Tuesday 30 January 2018

Government nuclear waste plan will bring 'Mobile Chernobyl' risk to Britain


 

Five years ago today Cumbria County Council, representing several Lake District and coastal communities, blocked Government attempts to develop a subterranean geologic repository for long-lived radioactive waste (GDF) (http://www.bbc.co.uk/news/uk-england-cumbria-21253673

Last week  specialist energy and environmental correspondents  reported on the latest attempts by ministers to resurrect this process, with a new 897 page public consultation, Working with communities: implementing geological disposal.(https://www.gov.uk/government/consultations/working-with-communities-implementing-geological-disposal)

They all reported, ministers have now decided backing “communities” with  significant multi-million pound financial incentives/compensation is the new approach.

In the consultation document, energy minister Richard Harrington writes: “We believe the best way to select a site for a geological disposal facility is in partnership with communities.”

He adds “Building and operating a geological disposal facility is a multi-billion pound, intergenerational, national infrastructure project, which is likely to bring substantial benefits to its host community, with skilled jobs for hundreds of people over many decade.”

The document asserts its purpose “is to gather views on how communities should be engaged and represented…”

The Government commits itself to the following policy: “The final decision to site a geological disposal facility in a community will not be taken until there has been a test of public support that demonstrates clear community support for development at a specific site.”

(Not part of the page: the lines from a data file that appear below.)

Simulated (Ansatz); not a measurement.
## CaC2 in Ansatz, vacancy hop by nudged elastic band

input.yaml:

The Government concept is to first identify a relevant‘ Search Area’ with some local support, and then back a ‘Host Community.’


The consultation insists that there will be all the usual opportunities for the public to have a say in the process through planning, safety, security and environmental permitting processes.

It is clear from the way the consultation that the government hasa very narrow concept of community, essentially the very close  area surrounding the planned GDF entrance

The one minor concession that there are wider ‘affected’ communities from such a 100 plus year development comes at Paragraph 4.7, which makes clear that transport links/routes, from the geological disposal facility site to the nearest port, railhead or primary road network (i.e. as far as where minor roads meet the nearest ‘A’ roads used for transport on a regional or county level’ will be considered relevant.

At footnote number 26 to the document adds: In selecting a site, the ‘delivery body’ would give consideration to existing transport infrastructure, suitable transport modes and routes, and appropriate mitigation measures to minimise any adverse impacts on a community.  

But the hundreds of miles of ‘affected communities along road and rail routes from radioactive waste stores, to any centralized repository, are being ignored.

Why does the Government believe  people living in these communities with  multiple loads of radioactive materials coming past where they live for many decades do not deserve significant financial compensation too?

In the US critics call this process, with some justification, “mobile Chernobyls’.